“I didn’t travel to Japan to find a technique. I went to understand what patience looks like when it’s applied to something sharp.”
— Drake, Founder
I didn’t plan to become a knife sharpener.
It started on a trip to Japan. I wasn’t there for knives specifically — I was there for the culture, the food, the discipline you feel in the air of every craftsman’s shop you walk past. But one afternoon in Kyoto, I stopped in front of a small knife sharpening stall in a covered market. The man behind the counter was probably seventy years old. He had a customer’s knife in his hand, and a stone in front of him, and he wasn’t looking at either one. He was feeling the angle through his fingers.
I stood there for twenty minutes watching him work. He didn’t rush. He didn’t check his phone. He moved through five different stones, each progressively finer, adjusting the pressure and angle with every pass in a way that looked like instinct but clearly wasn’t. When he finished, he ran his thumb across the edge and nodded once. Then he handed the knife back to the owner without a word.
That moment stayed with me.
When I came home to Atlanta, I started studying the technique seriously. I bought stones from Japan. I practiced on every knife in my kitchen until they all performed the way they were designed to. Then my neighbors started asking. Then a chef I knew. Then a restaurant. And eventually I realized: Atlanta needed this. Not a sharpening machine. Not a pull-through service. Someone who actually cared enough to learn the right way.
Premier Edge is the result of that trip — and every hour of practice since. Every knife I sharpen gets the same attention that old man in Kyoto gave to the blade in his hand. Because that’s what it deserves. Because that’s what you deserve, as the person who cooks with it.

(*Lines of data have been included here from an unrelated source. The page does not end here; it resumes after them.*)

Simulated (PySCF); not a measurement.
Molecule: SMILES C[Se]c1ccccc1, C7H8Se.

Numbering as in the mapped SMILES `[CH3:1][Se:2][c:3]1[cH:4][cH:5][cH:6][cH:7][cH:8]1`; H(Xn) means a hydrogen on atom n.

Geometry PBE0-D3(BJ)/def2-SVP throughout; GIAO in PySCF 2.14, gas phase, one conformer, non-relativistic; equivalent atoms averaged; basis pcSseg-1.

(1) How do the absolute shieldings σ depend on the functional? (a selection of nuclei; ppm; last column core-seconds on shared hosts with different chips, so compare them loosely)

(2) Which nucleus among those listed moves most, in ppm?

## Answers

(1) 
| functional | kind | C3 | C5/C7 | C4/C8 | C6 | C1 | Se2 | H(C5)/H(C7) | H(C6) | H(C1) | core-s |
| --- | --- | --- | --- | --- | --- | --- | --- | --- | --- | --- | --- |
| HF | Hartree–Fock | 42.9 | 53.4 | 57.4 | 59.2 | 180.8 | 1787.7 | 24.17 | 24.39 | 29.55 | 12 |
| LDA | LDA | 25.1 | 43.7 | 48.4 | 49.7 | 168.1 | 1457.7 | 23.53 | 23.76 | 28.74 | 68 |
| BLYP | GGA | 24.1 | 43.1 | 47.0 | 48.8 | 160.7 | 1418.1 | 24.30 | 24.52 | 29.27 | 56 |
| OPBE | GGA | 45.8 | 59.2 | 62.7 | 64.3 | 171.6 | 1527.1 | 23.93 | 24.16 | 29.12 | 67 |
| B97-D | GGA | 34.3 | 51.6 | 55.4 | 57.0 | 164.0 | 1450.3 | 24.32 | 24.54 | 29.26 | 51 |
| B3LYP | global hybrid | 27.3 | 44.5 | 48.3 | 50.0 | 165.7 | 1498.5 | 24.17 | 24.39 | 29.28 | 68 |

The stones make the difference.
Japanese whetstones work through a progression of grits — coarse to remove damage and reset the bevel, medium to refine the edge, fine and ultra-fine to polish it to a mirror finish. The grit number matters. The pressure matters. The angle matters — and keeping it consistent across every pass on every stone is the skill that takes years to develop.
A honing steel doesn’t sharpen. A pull-through sharpener removes too much material and creates an inconsistent edge. A Japanese whetstone, used correctly, restores the exact geometry your knife was designed with. That’s not marketing language — it’s metallurgy.

From home kitchens to professional lines.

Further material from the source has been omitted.